Chat freely about anything...

User avatar
By Phoenard-Team
#31017 We are currently in the middle of developing continuous serial communication over WiFi using the ESP8266. We have succeeded in this so far, but we have run into a suspected problem with the module.

After several seconds of continuous operation, the communication slows down to a crawl. With response times in the beginning of 30-150ms, they quickly shoot up to 5000+ms, followed by, what looks like, a complete crash of the ESP8266 module. This is what we have logged after some time of communication over TCP: http://pastebin.com/CsBQpEgD

Using TCPView I could not find an extraneous list of connections, so why is it eventually crashing with hundreds of CONNECT FAIL messages? It very much looks like the module is running out of memory before crashing, so a memory leak is not excluded. Is there something we should do to prevent such problems? Flush something? Restart the module every now and then? Once a connection is established on the computer side, the connection is not closed. So there is a back-and-forth of TCP packets.
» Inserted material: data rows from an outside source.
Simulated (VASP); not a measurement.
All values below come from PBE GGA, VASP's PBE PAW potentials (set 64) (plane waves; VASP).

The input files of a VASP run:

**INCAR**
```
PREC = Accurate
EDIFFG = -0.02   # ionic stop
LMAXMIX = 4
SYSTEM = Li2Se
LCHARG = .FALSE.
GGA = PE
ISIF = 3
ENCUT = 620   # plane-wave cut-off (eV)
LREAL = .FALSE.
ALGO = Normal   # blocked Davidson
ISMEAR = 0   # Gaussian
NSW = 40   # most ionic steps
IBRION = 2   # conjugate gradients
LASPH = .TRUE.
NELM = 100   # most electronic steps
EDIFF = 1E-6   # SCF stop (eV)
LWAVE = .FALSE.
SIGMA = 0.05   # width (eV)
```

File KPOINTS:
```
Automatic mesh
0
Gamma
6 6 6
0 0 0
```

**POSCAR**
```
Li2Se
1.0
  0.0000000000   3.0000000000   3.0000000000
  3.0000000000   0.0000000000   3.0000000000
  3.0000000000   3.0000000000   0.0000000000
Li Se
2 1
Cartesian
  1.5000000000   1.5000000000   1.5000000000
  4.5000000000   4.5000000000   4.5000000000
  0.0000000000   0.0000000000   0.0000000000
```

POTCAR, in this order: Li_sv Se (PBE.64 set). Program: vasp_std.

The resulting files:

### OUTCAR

If we run this same software over UDP, it does not suffer from this problem. A few packet losses (rarely) aside, it does not slow down at all.

The module is connected to a WiFi router, then starting up a TCP server as well listening on UDP on the same port. This way a computer can connect to it both using UDP and TCP. The bug does not go away if I only open up a TCP server (same results, connects over ID 0 instead). I have completely ruled out the microcontroller it runs on from being the problem; it crashes during the time the microcontroller is waiting for data to come from the chip. This is when the CONNECT FAIL is eventually received.

In case this is important; this is our current routine on the microcontroller that sends back the response data to the computer using CIPSEND. Command echo is turned off. http://pastebin.com/rnUTA6wB

That said, in the beginning it works great and communication is established at ~9kbps at 115200 baud. There is no data loss. After a while, it just...dies. :|

Really would like to know how to resolve this, since so far I am very happy about the module's performance.
User avatar
By Phoenard-Team
#31913 Further testing concluded that this only happens with my home WiFi. The public WiFi elsewhere does not suffer from this problem. Either it is caused by having multiple network interfaces on the computer side, or the WiFi network is having problems.

I ran wireshark to see what the problem could be:
Image

A few very obvious things show up:
    Transmission operates fine for a short while. No retransmissions.
    After about 30 seconds, a whole lot of retransmissions happen
    I also notice a lot of DNS lookups (ARP) for a server in Shenzen (?) to resolve local IP
    This all piles up until the device crashes (presumably, too many connections)

Anyone knows what this all might be caused by? It seems weird to perform a DNS lookup to resolve an IP address that it already is connected to. It is also weird that it keeps re-attempting these DNS lookups so often. It is also weird that the retransmissions over TCP can crash the device...